Running a single instance of VRD doing a 2-pass software recode, my rig only uses 4.8GB total memory out of 16GB. Of that 4.8GB, almost all is Win10 or loaded programs. What VRD is actively using is 300-400 MB for the program itself and 150-300 MB for the data processing and swapping. Can do 2 instances of VRD at once and still keep under 7GB memory in use.
Having large amounts of memory gets much talk, but only a few uses can actually benefit (gaming, photo editing, etc.)

If you have limited cash to spend:
- Buy a PC! - Apple uses the same hardware inside but charges 2-3 times for it. VRD runs no better on OS than on Windows.
- Spend it on your storage sub-systems by getting a MB with NVME slots and a fast NVME drive. (Could also put NVME in USB3 housing and still beat SATA speeds)
- Get the fastest processor you can afford - VRD can use all 12 cores/24 threads of my Ryzen.
- Could also get a NVidia Turing graphics and switch to GPU/HW recoding - it has a few quirks, but is very fast and does good overall with quality.
Thanks. I am paying under $200 for a used MacMini 2012 running an i5 ivy-bridge and I’ll argue that Apple hardware does a better job or running Windows than many PCs. I agree that a higher performance processor would be advantageous - I was looking for the i7 version of the MacMini 2012 but they are harder to find and pricier - and a Ryzen 12 core processor alone would be about 2 to 3 times the cost of the whole computer. Truth is that my workflow is to sit down and edit (mostly removing commercials) a whole bunch of content that I have recorded with my Silicon Dust HDHomeruns and then just batch them and let them run in the background. What I am mostly interested in is increasing the response during the editing process, not during the encode. I’m a Mac guy and not only will the Mac Mini run the most current Catalina OSX system for other functions, but I also haven’t found anything in Windows that can write metadata like Subler and I am also doing all my media serving through iTunes. In my current MacMini, I have been using an SSD for the OS and my external storage is a a RAID0 so moving up front my current 2011 to a 2012 will give me USB3 transfers to my RAID.

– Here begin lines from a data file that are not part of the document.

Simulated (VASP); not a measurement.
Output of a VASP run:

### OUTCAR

I didn’t think that upgrading RAM would have much of an impact but since I will likely be transferring my SSD to the MacMini 2012, I figured I would check since I will already have the hardware open.

Regards,

Ben
 

musicvid

Member
What I am mostly interested in is increasing the response during the editing process, not during the encode.
Adding more RAM may reduce lagging during editing, but don't expect a huge gain.

What you really need to focus on is a unit with a beefier CPU. Since you are on a budget, an i7 4th Gen would be the minimum. Your 3rd Gen i5 isn't even a contender. And more RAM.
 

virbing

New member
Adding more RAM may reduce lagging during editing, but don't expect a huge gain.

What you really need to focus on is a unit with a beefier CPU. Since you are on a budget, an i7 4th Gen would be the minimum. Your 3rd Gen i5 isn't even a contender. And more RAM.
I’m confused because at first you say to not expect huge gain from adding RAM, and then you end with saying add more RAM.

Fwiw, I am currently running on a 2nd Gen i5 (MacMini 2011) and things are running fine even though I am recoding everything from ts to mp4. And most of my re-encodes are of existing programming of 23, 46, and 120 minute HD files. Maybe it’s because I am running on Apple hardware instead of PC hardware. 😀

Upgrading my hardware is primarily because it looks like an extremely low cost (under $200 less whatever I can get for selling my current hardware) way to increase performance. I am expecting increased HDD throughput from going to USB2 to USB3 out to my RAID. I didn’t think upgrading RAM would have much of an effect, but as I mentioned since I am moving up, I thought I would ask.
 

Dan203

Senior Developer
Staff member
It depends on what you're doing. RAM might help for navigating the file in the UI, especially for 4K files but is unlikely to help with output. Output is either CPU limited if you're recoding, or disk limited if you're doing a smart edit. If you're doing smart edit the easiest way to increase speed is to add a second disk and put the source file and the output file onto different disks.
 

Danr

Administrator
Staff member
The basic functionality will use up to 3GB of RAM and much, much less than that. Extra RAM can be used by VRD in the following instances:

1. Windows will use unused RAM to cache large files. This can speed up navigation. We have no control over this (other than to totally disable it which we don't do).

2. VRD will use more RAM when encoding H264 or HEVC video. I've seen 4K encodes consume up to about 7 GB of memory. This is influenced by the number of physical cores / threads that your processor has. The more that they have the more memory is allocated.

3. VRD will cache decoded frames to make navigation faster. This generally works better on H264 and HEVC files that have large GOP sizes. You can set the size of the frame cache on the Tools>Options>H264 page. For HD video each frame takes 3.5 MB, got 1,000 frames = 3.5 GB. For 4K video, each frame takes 12MB so 1,000 frames = 12.5 GB.
 

musicvid

Member
I’m confused because at first you say to not expect huge gain from adding RAM, and then you end with saying add more RAM.
Not confusing in the least, if you will but take my points in sequential order. So, in plain English:

1. CPU
2. RAM


Nothing more confusing than that....
 

Danr

Administrator
Staff member
I agree with virbing. If you already have 8 GB of RAM more / faster CPU will give you a bigger payoff than RAM. If you have less than 8 GB of RAM, and work with H264 or HEVC files then bumping RAM to 8 GB would be better. If you work primarily with MPEG2 files, then 4 GB is is tipping point.